Youth march from Old City Hall to Regent Park to raise awareness about domestic abuse

Members of a Toronto youth group on Sunday marched from Old City Hall to Regent Park to raise awareness about domestic abuse — an issue which they say is very prevalent but is hardly talked about.

Youth Gravity said the march was about raising awareness against domestic violence by uniting community members and allowing their voices to be heard.

"We think that a lot of people in our community are dealing with domestic abuse right now but no one knows where to go for the support," Sal Sabila told CBC Toronto.

Sabila also said there was a link between domestic abuse and gang violence, noting that young people who are dealing with domestic abuse right now are twice more likely to be violent when they become older.

Silence is being driven by stigma

She said stigmatization is one factor driving the silence among victims of domestic abuse.

"There's a huge stigma about domestic abuse. If you leave your husband, if you leave your family, you are never ever going to be able to come back," Sabila said.

"Domestic abuse is not something you can just snap out of right away. It's something you've been dealing with for so many years, so long, you need to have time to deal with the mental health, to deal with the physical health."

According to Youth Gravity, children and youth that grow up in abusive households are six times more likely to take their own lives and three times more likely to repeat the cycle in adulthood than those who grow up without experiencing domestic abuse.

It said that stopping the cycle will ultimately lead to a safer city now and in the future.

Vharshaa Punithechelvan said while the issue of domestic abuse is very prevalent among the South Asian community, it is cross cultural.

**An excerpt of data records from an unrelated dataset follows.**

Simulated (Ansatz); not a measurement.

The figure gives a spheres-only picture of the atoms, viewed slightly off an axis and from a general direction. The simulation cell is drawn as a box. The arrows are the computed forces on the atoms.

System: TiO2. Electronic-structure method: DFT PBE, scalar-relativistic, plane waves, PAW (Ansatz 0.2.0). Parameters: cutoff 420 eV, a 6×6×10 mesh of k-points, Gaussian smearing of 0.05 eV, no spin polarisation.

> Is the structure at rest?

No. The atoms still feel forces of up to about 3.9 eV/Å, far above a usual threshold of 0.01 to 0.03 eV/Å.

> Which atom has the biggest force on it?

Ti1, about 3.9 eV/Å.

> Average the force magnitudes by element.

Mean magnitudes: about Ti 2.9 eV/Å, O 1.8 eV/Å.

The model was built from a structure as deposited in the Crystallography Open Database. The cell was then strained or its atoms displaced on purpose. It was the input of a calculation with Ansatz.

But she said the topic is often "put under a rug."

"People don't really believe it's an issue to be talked about."

Meanwhile, Sabin Ghimirey, one of the males who participated in Sunday's march, said domestic abuse affects all genders.

"For men, it's also teaching other men that it's not okay," he said.

"Let's speak about it more freely and tackle the issue, because only by speaking and having debates we can help society get better."